Unhappy bedfellows: Taarabt and the Tottenham shirt.

Unhappy bedfellows: Taarabt and the Tottenham shirt.

“We used to play in the French national team and he was just nutmegging the same guy for maybe four or five times, the manager used to tell him, ‘If you don’t give the ball, you come off.’ And he didn’t care. He was bringing us penalties, scoring goals.” – Armand Traoré

“I arrived to find that, at three o’clock in the afternoon, it was already night. I played for the Tottenham reserves against Chelsea and I could not understand how the English played. Somebody put me on the floor but there were no free-kicks, nothing. The referee just played on. When you play in France it’s quiet, the players do not talk. In England I hear players saying, ‘F**k off. Man on. Come on’. Players in my team, they are shouting at me. I think they’re insulting me.” – Adel Taarabt

Becoming a success wasn’t easy; Taarabt’s natural game as a teenager, his desire to play unencumbered by little things like positioning and tactical discipline, his bad attitude and his inability to speak the language made him the latest in a long line of enfant terrible’s to arrive in England, at Tottenham in this case, in January 2007. After two weeks in England he wanted to leave and by his last season at Spurs Juande Ramos refused to even give him a shirt number (the same fate befell Kevin Prince-Boateng who is now a superstar at AC Milan).Taarabt’s time at Tottenham, with its fall outs and frustrations, damaged his reputation amongst the mainstream media and football fans in general in a way in which it has yet to recover. Having arrived at Tottenham in 2007 hailed as the next Zidane, Taarabt wound up at Queens Park Rangers, a player with a reputation for being a ‘fruitcake’ found himself at a club run by fruitcakes.
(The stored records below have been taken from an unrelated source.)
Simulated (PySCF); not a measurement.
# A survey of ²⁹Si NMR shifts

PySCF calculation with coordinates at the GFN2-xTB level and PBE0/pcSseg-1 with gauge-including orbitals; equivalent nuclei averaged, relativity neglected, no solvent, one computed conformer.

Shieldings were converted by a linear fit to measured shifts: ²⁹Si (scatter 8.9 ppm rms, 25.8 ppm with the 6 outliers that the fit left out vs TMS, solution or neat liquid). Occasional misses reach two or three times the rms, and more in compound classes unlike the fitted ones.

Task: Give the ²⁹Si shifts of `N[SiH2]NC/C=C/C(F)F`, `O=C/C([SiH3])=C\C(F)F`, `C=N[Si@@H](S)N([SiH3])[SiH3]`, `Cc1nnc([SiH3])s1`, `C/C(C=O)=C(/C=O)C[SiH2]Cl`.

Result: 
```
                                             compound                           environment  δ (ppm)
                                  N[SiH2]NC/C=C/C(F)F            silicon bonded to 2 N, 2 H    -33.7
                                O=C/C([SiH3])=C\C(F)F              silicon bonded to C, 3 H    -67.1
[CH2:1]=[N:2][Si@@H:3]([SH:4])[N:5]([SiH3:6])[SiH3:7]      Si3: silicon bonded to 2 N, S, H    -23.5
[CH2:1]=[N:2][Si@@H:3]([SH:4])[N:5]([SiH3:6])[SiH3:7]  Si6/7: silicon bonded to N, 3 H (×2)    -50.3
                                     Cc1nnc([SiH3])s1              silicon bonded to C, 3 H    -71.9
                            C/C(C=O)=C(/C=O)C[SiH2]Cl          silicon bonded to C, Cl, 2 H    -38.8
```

It worked though. The things Taarabt did in the Championship for QPR between 2008 and 2011 won’t be repeated soon by any player in the division. Take the goal against Preston above. Taking the ball down from a goal kick inside his own half, Taarabt turns, brushing aside two challenges, rinses a third Preston player with a nutmeg, pushes the ball a few yards further and then nonchalantly swerves the ball into the top corner from 25 yards outside the goal. C’est magnifique. Watch it again. Few players at any level score goals as good as that. Few players are capable of that at any level.

He promised so much in his early loan spells at QPR. Neil Warnock took Adel under his wing once he became manager in 2009. For both it was a revelatory experience:

“Warnock’s wife [Sharon] has looked after me and his kids have been like family to me. I cannot describe our relationship. Sometimes I think God has brought this guy to me, I am very difficult guy to control but Neil does it.It is special between me and him, he changed my life. He tells me to just go out onto the pitch and enjoy it. After all that he has given me I try and repay him.

“When a manager tells you, ‘I want to play the team around you,’ then you think, ‘This manager loves me’. At half-time against Preston [in November], I wasn’t playing so well. Neil knows I don’t like it when the other players shout at me. So he took me to the showers and said, ‘What’s wrong?’ And in the second half I scored two goals.” – Adel Taarabt on his relationship with Neil Warnock.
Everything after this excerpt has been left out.